Saxophonist Sam Rivers
Courtesy of GRP Records

September 25, 1923 in Enid, Oklahoma


December 26th, 2011 in Orlando, Florida

A Father of Avant-Garde Jazz

Saxophonist Sam Rivers came up as a bebop musician, but his adventurous style brought him into the realm of free improvisation, where he rose to prominence along with the spread of free jazz in the 1960s. Rivers grew up on the road with his parents, Lillain and Samuel, who were gospel musicians. He began studying at the Boston Conservatory in 1947, and transferred to Boston University, where he studied composition. He soon got involved in the Boston jazz scene working along other students who would become known jazz musicians: Jaki Byard, Gigi Gryce, and Paul Gonsalves among others. It was through an important acquaintance, a young Tony Williams, That Rivers met Miles Davis, and performed with the trumpet player’s quintet for a brief time.

Rivers recorded Miles in Tokyo with the Miles Davis quintet, and though Davis eventually found a more fitting partner in Wayne Shorter, Rivers’ playing on this album is fluid and bold, and clearly headed in a unique direction. Rivers’ playing shows some influence from blues musicians such as T-Bone Walker, with whom he was working at the time. It also demonstrated a distinct approach to rhythm and harmony that would find a more appropriate home on the series of recordings he made with Blue Note Records as a leader.

Rivers is perhaps best known for his ballad “Beatrice” first released on Fuchsia Swing Song from 1964 on Blue Note Records with Tony Williams on drums, Ron Carter on bass, and Jaki Byard on piano. This album, as well as three others recorded from 1964 to 1967, show a mature Rivers coming into his own as a player, bandleader and composer. “Beatrice” has since become a jazz standard, one of the tunes that jazz musicians study, commit to memory, perform and record. It is rare for a piece written by a jazz player to enter standard repertoire, as most standards are drawn from musical theatre of the 1930s, 40s, and 50s.

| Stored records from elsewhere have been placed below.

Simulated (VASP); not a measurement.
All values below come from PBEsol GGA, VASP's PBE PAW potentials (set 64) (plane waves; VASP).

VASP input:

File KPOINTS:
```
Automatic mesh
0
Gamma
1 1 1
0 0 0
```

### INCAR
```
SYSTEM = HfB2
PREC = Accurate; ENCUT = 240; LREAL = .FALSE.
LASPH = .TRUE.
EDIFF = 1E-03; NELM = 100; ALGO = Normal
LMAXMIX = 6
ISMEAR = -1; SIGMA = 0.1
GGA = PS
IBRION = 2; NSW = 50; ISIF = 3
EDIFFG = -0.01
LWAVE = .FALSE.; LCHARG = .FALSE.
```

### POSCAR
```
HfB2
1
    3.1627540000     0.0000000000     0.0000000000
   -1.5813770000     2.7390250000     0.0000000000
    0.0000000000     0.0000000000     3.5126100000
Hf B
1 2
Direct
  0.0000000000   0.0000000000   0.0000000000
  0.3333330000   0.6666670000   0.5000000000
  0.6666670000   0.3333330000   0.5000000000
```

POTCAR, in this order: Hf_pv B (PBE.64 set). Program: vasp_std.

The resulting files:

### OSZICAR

With his wife Beatrice, for whom the famous song is named, in the 1970s Rivers opened up his rehearsal space in New York for musicians to perform for the public without having to deal with economic concerns. The space became an important and iconic incubator for the New York City avant-garde jazz scene, and was known as Studio Rivbea. An invaluable document of this period is Wildflowers, originally issued as a five-LP set in 1976 by Douglas Records, and reissued by the Knitting Factory’s Knit Classics line in 2000. These recordings catch Rivers and contemporaries such as Anthony Braxton, Wadada Leo Smith, and Albert Murray, among many others, searching for thief voices at the beginning of a musical movement.

Rivers eventually moved on to record four more albums as a leader with Impulse!, as well as other later albums with ECM, Black Saint, and other labels. A more complete discography as well as a biography with some revealing personal quotes can be found at Rivbea.com. Rivers’ later years found him focusing on a few important ensembles including his Rivbea Orchestra, a woodwind group called Winds of Manhattan, the Sam Rivers Trio with Dave Holland on bass and Barry Altschul on drums, and another trio with multi-instrumentalists Doug Mathews and Anthony Cole.

Rivers relocated to Orlando, Florida in the early 1990s at the behest of local musicians eager to play his compositions for big band. About the move he said “I'm very fortunate because I can bring in all my music, anything I write, and these musicians are able to play it the first time down. So, I mean it's a very, very, very great experience for me.” Rivers continued to perform with musicians young and old through his last years, including an especially notable album with pianist Jason Moran called Black Stars, and will be regarded as an important musician who constantly redefined the character of jazz improvisation and composition and who helped nurture an entire generation of his contemporaries.

Sam Rivers died of pneumonia in Orlando on December 26th, 2011. He was 88 years old.